I wouldn’t be young again if you paid me many thousands of dollars. Okay, if you offered me millions of dollars, I would indeed go back to my dentist and have him put the silver metal braces back on my teeth, but I would ask for a million per year (I had to wear them for four years!). I’ve heard that young’uns now-a-days have to wear them for about a week, and they can pick purple if they want to. Injustice number one.
You can tell I’m a senior because I’ve already used the term, now-a-days. Isn’t that pathetic? I didn’t realize it until I re-read that first paragraph. Those terms come out of my mouth without my brain even knowing it. When those expressions escape my lips, the knowingness that I am becoming my mother sends shivers up my bent spine. Injustice number two.
Now that I’ve re-read the second paragraph, I’m not sounding too happy about my age now, am I? But, really...would you be thirteen again...EVER? I grew EIGHT inches in my thirteenth year. By that summer, my little friends came up to my waist. I felt like the Empire State Building surrounded by a sea of three-floor, brownstone walk-ups. My legs were 4’9” long and my neck comprised the other foot bringing my adolescent frame to 5’9”. Injustice numbers three through twelve.
When you become a senior you just have to trade some things. You trade a turkey waddle for empowerment, waist-level bosoms for the sense of humor you always wished you had, and spider veins for the balls, I mean courage you’ve shown as a senior woman. God is funny like that, isn’t she? She gives and takes, and I think she must be REALLY old, don’t you?
Oh. I’d devote this paragraph to senior sex, but I have nothing to report. And, I’m not even sure that’s an injustice.
Yes, that old saying is so true. Youth is wasted on the young. That’s because they’re stupid. You don’t get smart until you’re in your forties. That is unless by then you got paranoid schizophrenia, accidentally went deaf and dumb, or married Donald Trump. Be that as it may, wisdom is wasted on the young. We invented Dairy Queen, free sex, and peasant blouses. We think The Secret is real and that the world will end, so who cares about how smart you are? Really. We only have about three years here to have some fun and max out our Citi Cards.
I guess I wouldn’t mind being young again as long as I can still know what I know now. When I was young I thought all grown-ups were smarter than I was just because they were older and had a cocktail in their hand. Now I’m the older person with a cocktail in my hand and I’m just now figuring things out. It took me 69 years to figure out that you have to do what your heart tells you to do and you can’t get spilled fingernail polish out of the carpet no matter what you do.
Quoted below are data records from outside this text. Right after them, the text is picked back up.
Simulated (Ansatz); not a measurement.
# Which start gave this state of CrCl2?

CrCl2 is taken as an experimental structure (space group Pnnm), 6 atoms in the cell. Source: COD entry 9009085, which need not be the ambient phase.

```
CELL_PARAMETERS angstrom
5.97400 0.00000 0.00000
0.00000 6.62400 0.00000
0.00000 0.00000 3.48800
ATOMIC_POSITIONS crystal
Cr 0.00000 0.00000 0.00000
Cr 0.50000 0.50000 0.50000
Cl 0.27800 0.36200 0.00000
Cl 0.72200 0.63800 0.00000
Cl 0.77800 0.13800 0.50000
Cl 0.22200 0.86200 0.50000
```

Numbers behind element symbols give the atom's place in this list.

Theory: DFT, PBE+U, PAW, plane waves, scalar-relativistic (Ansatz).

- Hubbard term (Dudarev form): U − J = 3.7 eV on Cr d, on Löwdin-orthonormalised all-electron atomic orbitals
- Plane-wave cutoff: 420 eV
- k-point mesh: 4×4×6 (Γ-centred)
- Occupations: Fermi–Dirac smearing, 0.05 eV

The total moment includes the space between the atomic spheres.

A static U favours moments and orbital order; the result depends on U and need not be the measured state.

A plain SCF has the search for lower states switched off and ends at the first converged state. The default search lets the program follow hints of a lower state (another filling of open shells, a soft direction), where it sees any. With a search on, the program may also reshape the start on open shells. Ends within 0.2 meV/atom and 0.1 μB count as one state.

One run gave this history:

I know now that the young people of today don’t want to hear anything we seniors have to say. They don’t’ want to listen to our well-learned lessons because they think we are relics who don’t know the first thing about Twitter, Facebook, or MySpace. That’s good, because secretly we are taking over the internet and learning how to use it to rid the world of texting, a Hanna Montana reboot, and Japanese computer-generated avatars with big, huge eyes. You can thank us for that one later.
And won’t you be surprised when suddenly the most important demographic becomes 60 to 80 years old instead of 18 to 24. All programming, ads and products will be aimed at us and ‘90210-2.0’ will go off the air in favor of…’The Kominski Method’!!! So learn all your lessons yourselves, you young punks. You’re on your own.